A fuel jettison system is required for transport category and general aviation aircraft if the maximum takeoff weight exceeds the maximum landing weight. The maximum takeoff and landing weights are design specifications and may be found in the Aircraft Type Certificate data sheets.

A fuel jettison system must be able to jettison enough fuel within 10 minutes for general aviation, or 15 minutes for transport category aircraft, to meet the requirements of the specifications and Federal Air Regulations. It must be operable under the conditions encountered during all operations of the aircraft.

Design requirements are that fuel jettisoning must be stopped with a minimum of fuel for 45 minutes of cruise at maximum continuous power for reciprocating engines. Turbine powered aircraft require enough fuel for takeoff and landing and 45 minutes cruising time.

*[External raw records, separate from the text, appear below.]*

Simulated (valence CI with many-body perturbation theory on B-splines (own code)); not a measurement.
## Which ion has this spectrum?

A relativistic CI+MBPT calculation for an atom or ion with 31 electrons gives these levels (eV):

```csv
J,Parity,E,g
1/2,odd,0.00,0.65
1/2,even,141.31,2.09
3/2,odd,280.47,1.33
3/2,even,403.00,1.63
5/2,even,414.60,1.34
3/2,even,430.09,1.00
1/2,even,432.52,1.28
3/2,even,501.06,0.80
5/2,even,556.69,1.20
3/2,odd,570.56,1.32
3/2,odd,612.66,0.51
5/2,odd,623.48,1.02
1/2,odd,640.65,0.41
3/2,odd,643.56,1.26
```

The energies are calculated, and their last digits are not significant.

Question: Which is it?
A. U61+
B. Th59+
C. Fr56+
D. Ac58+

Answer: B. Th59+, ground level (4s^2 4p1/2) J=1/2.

The fuel jettisoning system is usually divided into two separate, independent systems, one for each wing, so that lateral stability can be maintained by jettisoning fuel from the "heavy" wing if it is necessary to do so. Normally, if an unbalanced fuel load exists, fuel will be used from the "heavy" wing by supplying fuel to engines on the opposite wing. The system consists of lines, valves, dump chutes and chute operating mechanisms. Each wing contains either a fixed or an extendable dump chute depending upon system design. In either case the fuel must discharge clear of the airplane.